【Chapter 1】Logistic Regressions - stephanie0324/MachineLearning GitHub Wiki

Overview

Logistic regression is a statistical model used to predict the probability of a **binary outcome.
Logistic regression is most frequently used method for modeling binary response data and binary classification.

Key Concept: Odds and Log-Odds

Odds

The odds in favor of a particular event ( y = 1 ) can be expressed as: $ \text{odds}(y = 1 | x) = \frac{p}{1 - p} $ where ( p ) represents the probability of the positive class (e.g., class 1). In other words, odds is the ratio of the probability of an event occurring to the probability of it not occurring.

Log-Odds (Logit)

The logit function is the natural logarithm of the odds: $ \text{logit}(p) = \log \left( \frac{p}{1 - p} \right) $ The logit function takes values in the range (0, 1) and transforms them into values over the entire real number range (-∞, ∞).

In logistic regression, we assume a linear relationship between the weighted inputs (referred to as net inputs) and the log-odds: $ \text{logit}(p) = \beta_0 + \beta_1 x_1 + \beta_2 x_2 + \dots + \beta_k x_k$ This linear function relates the log-odds of the probability to the features ( x_1, x_2, \dots, x_k ) through the weights ( \beta_0, \beta_1, \dots, \beta_k ).

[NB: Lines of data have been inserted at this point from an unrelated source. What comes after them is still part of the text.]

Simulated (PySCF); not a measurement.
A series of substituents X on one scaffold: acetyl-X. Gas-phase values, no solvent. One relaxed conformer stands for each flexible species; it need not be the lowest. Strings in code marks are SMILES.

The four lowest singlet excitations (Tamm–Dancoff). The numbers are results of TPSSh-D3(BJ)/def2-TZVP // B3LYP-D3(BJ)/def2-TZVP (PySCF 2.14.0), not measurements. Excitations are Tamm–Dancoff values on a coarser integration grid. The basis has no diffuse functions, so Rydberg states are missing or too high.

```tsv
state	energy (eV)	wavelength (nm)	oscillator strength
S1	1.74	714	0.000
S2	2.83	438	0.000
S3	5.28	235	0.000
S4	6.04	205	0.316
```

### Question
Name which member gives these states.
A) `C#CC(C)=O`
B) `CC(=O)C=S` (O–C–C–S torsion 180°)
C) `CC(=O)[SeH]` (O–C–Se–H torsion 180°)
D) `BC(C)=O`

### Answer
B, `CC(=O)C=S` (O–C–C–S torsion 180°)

However, the ultimate goal is to predict the probability ( p ), not just the log-odds. The inverse logit function maps the log-odds back to the probability ( p ) between 0 and 1.

Sigmoid Function (Logistic Function)

The inverse of the logit function is the logistic sigmoid function, which has the following form: $ p = \frac{1}{1 + e^{-z}} $ where ( z = \beta_0 + \beta_1 x_1 + \dots + \beta_k x_k ) is the net input (a linear combination of the features).

The sigmoid function has an S-shape and maps values from ( -\infty ) to ( +\infty ) onto the interval ( (0, 1) ), making it a perfect choice for modeling probabilities.

Final Thoughts

Logistic regression is a simple yet powerful model for binary classification. It’s based on a probabilistic framework that allows us to estimate the probability of an event, and it uses the logistic sigmoid function to map the linear output into a valid probability. Logistic regression can also be extended to multiclass classification through techniques such as multinomial logistic regression or One-vs-Rest (OvR).